Priorities, priorities: here are mine (and seven others’ lists)

On March 13, the League of Women Voters held its Candidate Forum for the D214 election.  Due to the number of candidates and the one hour length, each candidate had very little time to answer questions posed, but I want to revisit it nonetheless for the key question asked of each candidate:  what are your priorities?  You can see my response at about the 33 minute mark, as posted on YouTube.

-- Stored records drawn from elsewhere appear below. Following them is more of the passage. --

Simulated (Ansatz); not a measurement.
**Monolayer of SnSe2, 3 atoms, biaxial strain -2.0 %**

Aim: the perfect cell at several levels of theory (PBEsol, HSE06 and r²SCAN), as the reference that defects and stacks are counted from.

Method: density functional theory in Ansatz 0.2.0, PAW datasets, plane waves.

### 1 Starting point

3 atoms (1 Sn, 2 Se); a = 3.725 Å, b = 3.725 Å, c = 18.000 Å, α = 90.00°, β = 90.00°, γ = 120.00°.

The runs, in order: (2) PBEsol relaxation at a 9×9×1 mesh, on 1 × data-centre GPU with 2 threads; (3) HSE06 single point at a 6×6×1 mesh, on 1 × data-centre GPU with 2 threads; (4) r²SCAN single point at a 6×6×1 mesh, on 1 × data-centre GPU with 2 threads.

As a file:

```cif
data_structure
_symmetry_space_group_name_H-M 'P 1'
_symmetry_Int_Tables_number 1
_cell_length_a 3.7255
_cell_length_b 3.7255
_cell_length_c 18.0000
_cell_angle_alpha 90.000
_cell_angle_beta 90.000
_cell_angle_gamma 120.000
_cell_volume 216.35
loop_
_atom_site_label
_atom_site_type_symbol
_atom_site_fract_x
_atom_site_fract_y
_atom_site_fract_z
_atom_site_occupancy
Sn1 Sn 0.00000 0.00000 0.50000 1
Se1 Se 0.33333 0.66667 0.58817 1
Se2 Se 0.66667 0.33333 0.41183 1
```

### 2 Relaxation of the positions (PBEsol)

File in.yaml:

Here are all the responses, by candidate:

Millie Palmer

  1. With the return to in-school, focus on social and emotional learning.
  2. Diversity, equity, and inclusion.
  3. Technology and communication in the district.

Richard Menninga

  1. Open schools — and keeping schools open.
  2. Make up for lost learning-year.
  3. Massive budget issues, due to track closing, unemployment, etc.

Lenny Walker

  1. Safe schools/safe spaces/welcoming and supporting, drug-free.
  2. Social and emotional learning.
  3. DEI plan.
  4. Balanced budget.

Jackie Ryan

  1. Regain in-person instruction as robust and safely as possible for all students.
  2. Equity and safe schools.
  3. Fiscal responsibility/cost savings/reduce administrative costs.

Mark Hineman

  1. Choices available for students and parents for return-to-school, and in general.
  2. Finances are solid.
  3.  No third priority?

Andrea Rauch

  1. Maintaining safety and security of all students using CARES Act money.
  2. Creating inclusive environment for students & staff.
  3. Social and emotional needs, e.g., students not returning to school for economic reasons.

Tony Rosselli

  1. Get schools open and keep them open.
  2. Technology re-evaluation/zoom is not robust.
  3. Re-evaluate the budget.

Elizabeth Bauer — yes, me!

  1. Find means of enabling continuing home learning as needed while eliminating the requirement that teachers divide their time.
  2. Address achievement disparities by demographics.
  3. Evaluate whether there is an appropriate balance between career pathways and fine arts.

Do you, as I do, find it a bit rich that after 14 years of complete control over the School Board, the Supporters of District 214 Slate has now “discovered” their new issue of DEI, which they might have, oh, say, sought to address at any point in the past 14 years?

Do you wonder whether Walker and Hineman have problems with counting to three?

Do you question what the “Slate” candidates have in mind with “social and emotional learning,” particularly since the one school with a “slot” in its school day for this, RMHS with its “Seminar” class, has had it removed?

In any event, I will remind readers that these are, indeed, my concerns outside of the governance and transparency issues so connected  up with the school closings: the short-term concern of getting at-home and in-person learning right, and the longer-term issues of working on achievement disparities plus keeping career pathways and the desire for “top achievement” balanced with students’ other needs, the fine arts, and other programs.